Arguably Britain's finest weightlifter of the last generation, Morgan is a man who is prepared to break through the pain barrier to get what he wants. He did that in Victoria, Canada, four years ago and now he is ready to do it again at his fifth Games.

Now 34, Morgan has, in effect, done the same sort of sporting U-turn that Britain's four-time Olympic gold medal rower Steve Redgrave did in the wake of his Atlanta glory. Despite telling a reporter to "bloody shoot me" if he ever got back into a boat again, Redgrave just could not resist the challenge of trying for one more gold.

For the Olympics read the Commonwealth Games, and for Redgrave read Morgan. "My life ambition has been to do something that nobody else has achieved," the Cambridge-based Welshman said. "If you are someone who has done something unique then I believe you can do anything.

"No athlete, in any sport, has won five Commonwealth Games titles. It seems a shame not to have a go, even though I hadn't lifted competitively for three years until I made my comeback at the end of last year.

"When I won the gold in Victoria, Canada, four years ago I simply said to myself 'enough is enough'. It was so hard winning that fourth title. I was injured during the last stages of the build-up to the Games after snapping a tendon in my wrist and I also had personal problems, including the death of my dad four weeks before the Games opened.

"By the end of the Games I was knackered because the competition had been so much closer than it should have been. I was competing against people who were inferior in class to me, yet because of my problems it had finished as such a close contest. So when it was all over I said never again. I was just too tired to contemplate going on competing any more.

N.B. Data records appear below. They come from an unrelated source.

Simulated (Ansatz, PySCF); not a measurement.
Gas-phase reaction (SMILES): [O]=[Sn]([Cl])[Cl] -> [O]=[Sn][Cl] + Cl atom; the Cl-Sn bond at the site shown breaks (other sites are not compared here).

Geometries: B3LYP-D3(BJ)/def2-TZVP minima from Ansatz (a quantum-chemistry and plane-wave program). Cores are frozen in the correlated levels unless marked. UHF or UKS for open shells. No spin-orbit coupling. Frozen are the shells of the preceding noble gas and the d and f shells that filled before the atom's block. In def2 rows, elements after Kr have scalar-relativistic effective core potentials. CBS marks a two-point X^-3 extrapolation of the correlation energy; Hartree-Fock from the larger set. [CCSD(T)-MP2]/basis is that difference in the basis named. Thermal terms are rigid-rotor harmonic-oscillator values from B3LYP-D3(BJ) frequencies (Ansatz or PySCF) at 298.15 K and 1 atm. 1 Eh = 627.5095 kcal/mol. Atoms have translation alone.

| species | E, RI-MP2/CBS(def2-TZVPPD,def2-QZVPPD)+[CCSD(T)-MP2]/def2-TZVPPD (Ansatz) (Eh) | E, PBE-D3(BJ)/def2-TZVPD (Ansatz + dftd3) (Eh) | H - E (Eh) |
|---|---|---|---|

"But I guess I was talking a bit like a woman after having her first child. At that stage she says there is no chance of having another baby, yet a few months on she is planning an addition to her family."

It took Morgan almost three years to decide to call an end to his self- imposed exile from the sport he had graced since the early Eighties. Keeping fit with some recreational running, rowing and cycling did not compare to battling with the best lifters in the world.

The 1984 world middleweight champion, Morgan twice finished fourth at the Olympic Games and to this day resents the fact he has not received the accolades and support in Wales his achievements merit. Perhaps that is why he has decided to have one more crack at convincing the people in the land of his father that he is on a par with the likes of Lynn Davies, Colin Jackson and Gareth Edwards.

Morgan first struck gold as an 18-year-old in Brisbane. He successfully defended his title in Edinburgh four years later before scooping the pool in Auckland in 1990 when he took all three gold medals - clean and jerk, snatch and overall. That made it five gold medals on the mantelpiece and two more followed at the Victoria Games, including a fourth overall title.

Morgan's self-imposed exile ended in hopeful style when he began his warm-up for the Games in at the Welsh trials in Cardiff in March. Showing no signs of rustiness, and a typical competitive edge, he twice bettered the 77kg class Commonwealth snatch record. "I was very encouraged by what I did at the Welsh trials. I knew that I still had some way to go but the spark was back and I was confident afterwards that I could get back to my best by the time the Games started," Morgan said.

"The Commonwealth record in the snatch section was 137.5kg, but I raised it to 145kg. That should send a clear message to the other lifters in the Commonwealth that I mean business again. I want to get back to my best totals of a decade ago - 155kg snatch and 190kg clean and jerk - by the time I go to Kuala Lumpur."

Although Morgan ended with a modest overall total of 305kg - 145kg snatch and 160kg clean and jerk - at the Welsh trials it was enough to convince him he was doing the right thing in chasing his dream. And if he gets that fifth title? Do not bet against a sixth.